Project

General

Profile

action #116848

Ensure kdump is enabled and working on all OSD machines

Added by nicksinger 2 months ago. Updated about 1 month ago.

Status:
Resolved
Priority:
Normal
Assignee:
Target version:
Start date:
2022-09-20
Due date:
2022-10-25
% Done:

0%

Estimated time:

Description

Observation

With https://gitlab.suse.de/openqa/salt-states-openqa/-/merge_requests/733 we introduce automatic reboots on all machines if the kernel panics. This could hide away problems. Therefore we should make sure to enable kdump on all machines to get reports if the kernel panics and fix the underlying problem. Rebooting should just be a workaround not the solution.

Acceptance Criteria


Related issues

Related to openQA Infrastructure - action #116722: openqa.suse.de is not reachable 2022-09-18, no ping response, postgreSQL OOM and kernel panics size:MBlocked2022-09-182023-01-20

History

#1 Updated by nicksinger 2 months ago

  • Description updated (diff)

#2 Updated by nicksinger 2 months ago

  • Description updated (diff)

#3 Updated by okurz 2 months ago

  • Related to action #116722: openqa.suse.de is not reachable 2022-09-18, no ping response, postgreSQL OOM and kernel panics size:M added

#4 Updated by okurz 2 months ago

  • Target version set to Ready

Fully agreeing. I mentioned enabling kdump in #116722 already

#5 Updated by okurz 2 months ago

  • Status changed from New to Feedback
  • Assignee set to okurz

#6 Updated by okurz about 2 months ago

  • Status changed from Feedback to New
  • Assignee deleted (okurz)

MR merged. Testing out kdump by triggering a crash. On openqaworker12 did echo c > /proc/sysrq-trigger. On IPMI SOL we could monitor that the crashkernel boots and writes dump and log files to /kdump/mnt/var/crash/ so we should be able to find the stuff in the root file system later in /var/crash. But then an error occurred:

INFO: Email failed: SMTP server not reachable

We could not find helpful messages in the logfile which would tell us where the problem lies. So email sending needs to be investigated.

Also after reboot kdump services fail e.g. on backup.qa.suse.de as the crashkernel boot parameter is missing. Likely it was never enabled on installation. But we can move the corresponding part in salt that sets this boot parameter also to the kdump state.
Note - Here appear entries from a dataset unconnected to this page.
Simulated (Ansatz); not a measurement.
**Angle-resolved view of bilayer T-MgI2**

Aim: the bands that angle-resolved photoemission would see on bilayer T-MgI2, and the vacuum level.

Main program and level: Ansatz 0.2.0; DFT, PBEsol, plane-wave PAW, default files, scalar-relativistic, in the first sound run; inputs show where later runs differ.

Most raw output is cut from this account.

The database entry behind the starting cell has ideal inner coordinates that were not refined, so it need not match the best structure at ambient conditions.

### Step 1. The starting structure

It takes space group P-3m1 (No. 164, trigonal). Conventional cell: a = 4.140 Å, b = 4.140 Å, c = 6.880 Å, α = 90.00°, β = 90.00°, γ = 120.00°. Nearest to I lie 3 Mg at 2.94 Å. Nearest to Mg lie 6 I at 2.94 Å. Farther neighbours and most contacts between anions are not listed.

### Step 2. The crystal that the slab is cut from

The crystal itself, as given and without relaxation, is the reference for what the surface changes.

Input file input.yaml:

#7 Updated by mkittler about 2 months ago

  • Status changed from New to In Progress
  • Assignee set to mkittler

Now related systemd units are failing:

martchus@openqa:~> sudo systemctl status kdump
× kdump.service - Load kdump kernel and initrd
     Loaded: loaded (/usr/lib/systemd/system/kdump.service; enabled; vendor preset: disabled)
     Active: failed (Result: exit-code) since Sun 2022-10-09 03:32:57 CEST; 1 day 8h ago
    Process: 1184 ExecStart=/usr/lib/kdump/load.sh --update (code=exited, status=1/FAILURE)
   Main PID: 1184 (code=exited, status=1/FAILURE)

Okt 09 03:32:29 openqa systemd[1]: Starting Load kdump kernel and initrd...
Okt 09 03:32:57 openqa load.sh[1184]: Memory for crashkernel is not reserved
Okt 09 03:32:57 openqa load.sh[1184]: Please reserve memory by passing"crashkernel=X@Y" parameter to kernel
Okt 09 03:32:57 openqa load.sh[1184]: Then try to loading kdump kernel
Okt 09 03:32:57 openqa load.sh[1184]: Memory for crashkernel is not reserved
Okt 09 03:32:57 openqa load.sh[1184]: Please reserve memory by passing"crashkernel=X@Y" parameter to kernel
Okt 09 03:32:57 openqa load.sh[1184]: Then try to loading kdump kernel
Okt 09 03:32:57 openqa systemd[1]: kdump.service: Main process exited, code=exited, status=1/FAILURE
Okt 09 03:32:57 openqa systemd[1]: kdump.service: Failed with result 'exit-code'.
Okt 09 03:32:57 openqa systemd[1]: Failed to start Load kdump kernel and initrd.

I've been resetting those units for now.

#9 Updated by openqa_review about 2 months ago

  • Due date set to 2022-10-25

Setting due date based on mean cycle time of SUSE QE Tools

#10 Updated by mkittler about 2 months ago

  • Status changed from In Progress to Feedback

It still works on the workers as before with the updated /etc/default/grub and /boot/grub2/grub.cfg, e.g.:

Okt 11 09:44:41 QA-Power8-5-kvm kernel: Reserving 210MB of memory at 128MB for crashkernel (System RAM: 262144MB)

I cannot check other hosts besides OSD right as they're currently in maintenance but /etc/default/grub and /boot/grub2/grub.cfg look good on OSD.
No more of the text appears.